Define a dedicated zone in the http {} block (in nginx.conf):

# Admin login — strict, brute-force resistant.
limit_req_zone $binary_remote_addr zone=tcms_login:10m rate=1r/s;

# MCP — agents batch calls, so allow a higher sustained rate + burst.
limit_req_zone $binary_remote_addr zone=tcms_mcp:10m rate=10r/s;

Apply each in its own location inside the server block, before the generic location /:

location = /mcp {
    limit_req zone=tcms_mcp burst=30 nodelay;
    try_files $uri /index.php$is_args$args;
}

location = /admin/login {
    limit_req zone=tcms_login burst=5 nodelay;
    try_files $uri /index.php$is_args$args;
}

burst absorbs the parallel spike; nodelay serves the burst immediately rather than queuing it (queuing also reads as latency to the agent). Tune rate/burst up if you run many concurrent agents. Total CMS also applies its own per-IP throttle for anonymous MCP callers (mcp.publicIpPerMinute) — the Nginx zone sits in front of it; size the Nginx limit at or above the application limit so legitimate traffic isn't cut off before T3's own 429 logic runs. See MCP Server → Rate limiting for the application-layer side.

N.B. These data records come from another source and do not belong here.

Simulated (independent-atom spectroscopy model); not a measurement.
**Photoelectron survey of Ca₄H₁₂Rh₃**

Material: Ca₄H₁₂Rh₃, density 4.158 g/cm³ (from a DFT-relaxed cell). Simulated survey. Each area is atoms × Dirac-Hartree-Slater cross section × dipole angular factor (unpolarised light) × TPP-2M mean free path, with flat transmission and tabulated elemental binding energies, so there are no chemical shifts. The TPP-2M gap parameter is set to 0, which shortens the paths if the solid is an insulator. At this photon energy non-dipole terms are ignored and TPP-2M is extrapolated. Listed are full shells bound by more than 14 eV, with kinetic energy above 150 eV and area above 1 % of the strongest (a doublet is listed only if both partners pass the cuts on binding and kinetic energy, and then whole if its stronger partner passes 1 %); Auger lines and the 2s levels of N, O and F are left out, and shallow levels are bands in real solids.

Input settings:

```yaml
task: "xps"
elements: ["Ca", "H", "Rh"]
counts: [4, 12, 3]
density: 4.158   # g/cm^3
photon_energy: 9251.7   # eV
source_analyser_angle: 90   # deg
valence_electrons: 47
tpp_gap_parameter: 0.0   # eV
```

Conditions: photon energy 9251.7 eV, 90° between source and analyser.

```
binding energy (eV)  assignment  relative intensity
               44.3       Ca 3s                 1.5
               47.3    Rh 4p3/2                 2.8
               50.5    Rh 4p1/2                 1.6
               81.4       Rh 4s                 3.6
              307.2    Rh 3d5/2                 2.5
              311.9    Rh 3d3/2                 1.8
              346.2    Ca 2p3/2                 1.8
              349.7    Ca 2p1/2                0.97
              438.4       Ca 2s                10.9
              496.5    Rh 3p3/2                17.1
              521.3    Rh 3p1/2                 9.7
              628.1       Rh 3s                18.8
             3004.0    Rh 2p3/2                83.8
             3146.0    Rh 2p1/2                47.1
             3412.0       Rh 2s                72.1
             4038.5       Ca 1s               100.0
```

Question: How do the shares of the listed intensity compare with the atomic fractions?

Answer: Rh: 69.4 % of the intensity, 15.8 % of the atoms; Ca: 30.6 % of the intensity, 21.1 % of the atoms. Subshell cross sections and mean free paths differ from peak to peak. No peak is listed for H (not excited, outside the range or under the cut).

Verifying Your Configuration

After editing the server block:

  1. Test the configuration: nginx -t
  2. Reload Nginx: systemctl reload nginx
  3. Navigate to your Total CMS admin URL. If you see a 404, double-check the try_files directive — it must fall back to index.php.
  4. Request a route that doesn't map to a file (/sitemap, /admin/login). If Nginx 404s instead of Total CMS, the front-controller rule isn't firing.
  5. Try to fetch a tcms-data/ file directly. You should get a 403 (or a 404 if the directory sits outside the docroot). If you can read the file, the deny rule isn't being applied — check that the block sits before location /.
  6. If you see a 502 Bad Gateway, verify your PHP-FPM socket path is correct and that PHP-FPM is running.